Donald Hoenig, a fourth-generation Vice President of Operations, plans to have all renovations completed in December.
The Raceway Golf Club in Thompson, Conn., was originally built in 1947 and consistently has ongoing renovations at its courses and clubhouse. In about a month, Raceway GC is undergoing its main renovations, including additions to the clubhouse that have been part of the club’s long-term vision for about 20 years.
Donald Hoenig, a fourth-generation Vice President of Operations, says these additions have been a long time coming, and Raceway GC finally feels confident enough to pursue them.
“We finally committed to doing this, but we’ve been talking about it forever,” says Hoenig. “My point has always been that if we do it, we can’t just spend money making different spaces do the same thing. It has to pay for itself. It has to create a new revenue stream to make sense.”
With this philosophy, Hoenig decided to remove the event tent behind the main clubhouse at Raceway GC because it wasn’t adding the value the club wanted. He says the extra space the tent provided was helpful, but it was hard to heat and cool. Adding onto the actual building fixes this problem.
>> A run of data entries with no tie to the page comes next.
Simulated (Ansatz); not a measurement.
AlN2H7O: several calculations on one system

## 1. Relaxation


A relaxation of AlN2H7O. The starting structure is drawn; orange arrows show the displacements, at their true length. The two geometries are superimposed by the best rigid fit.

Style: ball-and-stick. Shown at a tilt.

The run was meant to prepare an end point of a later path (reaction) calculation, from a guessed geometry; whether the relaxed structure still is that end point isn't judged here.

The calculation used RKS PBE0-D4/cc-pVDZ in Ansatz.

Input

“We decided to incorporate simulators into the addition because they give golf courses a winter business model—a new revenue stream,” says Hoenig.
Simulators around Raceway GC aren’t very prominent, says Hoenig, although there are some courses with temporary ones or smaller ones in strip malls.
“But there’s no fun center like we are trying to build here,” he says.
The addition features four golf simulators with three glass garage doors that showcase the road and drifting courses, a unique aspect of Raceway GC. Because not only is Raceway Golf Club an 18-hole golf course, but it also features the first paved, oval racetrack in the country, as well as a purpose-built road course.
“We have basically two businesses and all this history, so we knew the additions had to highlight that,” he says.
The new addition also features over 600 square feet of putting green, a wraparound patio overlooking the race track, a racing simulator, and, in the center of the bar, Hoenig is having the whole island be a full-sized, modified race car.
“It’ll actually be Ryan Preece’s (a motorsport racing driver) car that he raced on our track and won championships with,” says Hoenig.
Dropping down from both sides of the bar and floating from the ceiling are 16-tap beer systems on each side of the car, between the wheel wells.
Hoenig plans on having all these renovations done in December.